Jay: "See that right there? That is the Internet Radio Equality Act, and it's about to bring down this shit. Don, explain it to them."

Donald: "Alright, listen closely. I don't want to repeat myself, and I sure as hell don't want to have to unload this clip on you motherfuckers. What we are proposing is simple. We need to modernize section 118 of the Copyright Act. Don't you understand that over 800 stations across the country are noncommercial? Section 118 has always read that public radio serves a different purpose from those commercial motherfuckers, and because of this, they can't pay the same types of rates."

Jay: "Basically, what Don is saying is that this shit is whack and we need to get a handle on this before May 15. Because on May 15, the CRB ruling goes into effect and we can't be having that, can we Don?"

Don: "Hell no!"

Jay: "Right. So our bill is going to propose that we update the royalty rates to those of the satellite radio stations. This way we can make this shit fair and not ridiculous like James, Stanley, and William want it to be.

Don: "That's right bitches."

If you want to support the cause of SaveNetRadio, you should give them a visit.

RTX and Totimoshi Set Out on Tour; Senile Bigots Prepare to Get All Riled Up

Time was, in the mid '90s, that Royal Trux were getting their shit out there. Remember the post-Nirvana corporate sweep of the underground? In one of the more surprising twists of those quaint times, Virgin saw potential streams of $$$ being squeezed out of the delectable psyches of Neil Hagerty and Jennifer Herrema. They signed them to the label, and you do tend to wonder what the fuck the Virgin A&R goons were thinking. I mean, have you heard Twin Infinitives?
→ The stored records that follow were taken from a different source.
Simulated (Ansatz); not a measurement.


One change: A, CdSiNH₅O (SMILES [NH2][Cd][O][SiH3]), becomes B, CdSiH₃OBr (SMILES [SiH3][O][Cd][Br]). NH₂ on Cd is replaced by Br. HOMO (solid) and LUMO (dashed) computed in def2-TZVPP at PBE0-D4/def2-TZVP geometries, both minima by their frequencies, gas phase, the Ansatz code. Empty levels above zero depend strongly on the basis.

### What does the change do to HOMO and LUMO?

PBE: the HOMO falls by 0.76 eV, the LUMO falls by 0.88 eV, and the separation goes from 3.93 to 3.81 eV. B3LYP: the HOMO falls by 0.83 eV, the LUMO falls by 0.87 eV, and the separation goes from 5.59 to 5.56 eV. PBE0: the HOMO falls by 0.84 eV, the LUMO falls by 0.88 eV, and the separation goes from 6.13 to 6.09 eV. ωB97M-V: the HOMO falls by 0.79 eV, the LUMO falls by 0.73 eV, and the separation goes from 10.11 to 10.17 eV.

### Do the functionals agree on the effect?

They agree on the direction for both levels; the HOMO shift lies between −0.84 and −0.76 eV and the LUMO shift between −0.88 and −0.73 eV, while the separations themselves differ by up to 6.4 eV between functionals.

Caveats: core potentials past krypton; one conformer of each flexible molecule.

Sure enough, Virgin dumped them from the label after their second LP for them, Sweet Sixteen, was released with the cover that just keeps on giving every time you see it -- a close-up photo of a toilet bowl overflowing with puke and shit. Wal-Mart probably chose not to stock the record. They left the label in a financially agreeable situation with the completed master tapes for their next album stuffed down their loon pants and rushed back to Drag City to continue their reign of magnificence. Sweet.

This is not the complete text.